One key emotional difficulty is that constantly attacking problems is kind of depressing: it never seems to work. There are no solutions, only countermeasures. And when these problems are core to the business (ie, source of competitive advantage), well, they’re not easy t solve routinely and more often than not, the subjective impression is that we’re failing. Again. (What do you mean the 5S has come backwards? or the pull system is down? or there a new quality problems in the red bins? we need to do this AGAIN?)

And yet, through the grind of the cycles of kaizen although we feel like we’re failing or floundering, the overall capability improves and results start soaring. It’s bizarre. Oddly enough, the people within the system (those being constantly asked to solve problems) more often than not do not see the link. Yet, reaching out for perfection by all people all the time is what produces results, not reaching it sporadically here and there.

True North is essential to communicate this stretching towards perfection. Without true north, problem solving because yet another corporate raindance, formalized behaviour as we see too often with “lean” implementations. The first time I came across a true North specific description was Hajime Ohba’s slide:

WHAT WE NEED TO DO, NOT WHAT WE CAN DO:

Customer satisfaction:

0 defects

100% value added

1×1, in sequence, on demand

Human development:

Physical & Mental Safety

Security

Professional Challenge

Everyone, every minute, every day,

Another form of true north is practiced by lean CEOs who will aime to:

Reduce accidents by 50% a year every year,

Reduce quality incidents by 50% a year every year

Reduce inventory by 20% a year every year

Improve productivity by 15% a year every year

As they stretch for such goals, they know that their growth is dependent on their customer lead-time and quality, and that if they can’t reach the goal they need to hansei and look for a different way of doing things.

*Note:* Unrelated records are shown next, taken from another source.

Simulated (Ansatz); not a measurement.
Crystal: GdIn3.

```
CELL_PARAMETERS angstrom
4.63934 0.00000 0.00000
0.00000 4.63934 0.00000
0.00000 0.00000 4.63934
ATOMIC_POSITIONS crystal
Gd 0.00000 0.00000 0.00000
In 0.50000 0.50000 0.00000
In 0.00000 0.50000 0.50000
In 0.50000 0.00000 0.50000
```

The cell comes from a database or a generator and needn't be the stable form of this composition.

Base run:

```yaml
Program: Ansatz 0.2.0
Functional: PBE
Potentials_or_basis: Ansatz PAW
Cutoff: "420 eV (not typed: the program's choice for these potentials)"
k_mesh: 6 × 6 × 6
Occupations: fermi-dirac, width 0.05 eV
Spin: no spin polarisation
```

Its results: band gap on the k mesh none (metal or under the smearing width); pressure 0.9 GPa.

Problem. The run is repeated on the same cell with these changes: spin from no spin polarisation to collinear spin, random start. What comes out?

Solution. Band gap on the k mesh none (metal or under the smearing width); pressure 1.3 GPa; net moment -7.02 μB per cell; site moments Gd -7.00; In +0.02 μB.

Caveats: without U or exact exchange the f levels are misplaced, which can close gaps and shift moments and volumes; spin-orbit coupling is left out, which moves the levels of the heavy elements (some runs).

So, I’ve come to believe that without true north there can’t be any meaningful kaizen because people will protect themselves from failure in any way they can. In reaching for True North, sure we fail – it would be hubris to expect different – but we also know that we’re working for larger stakes, that there is something profoundly esthetic and, yes, human, about the job and how we go about it. True North is what makes us all belong to the same project of constant search of perfection.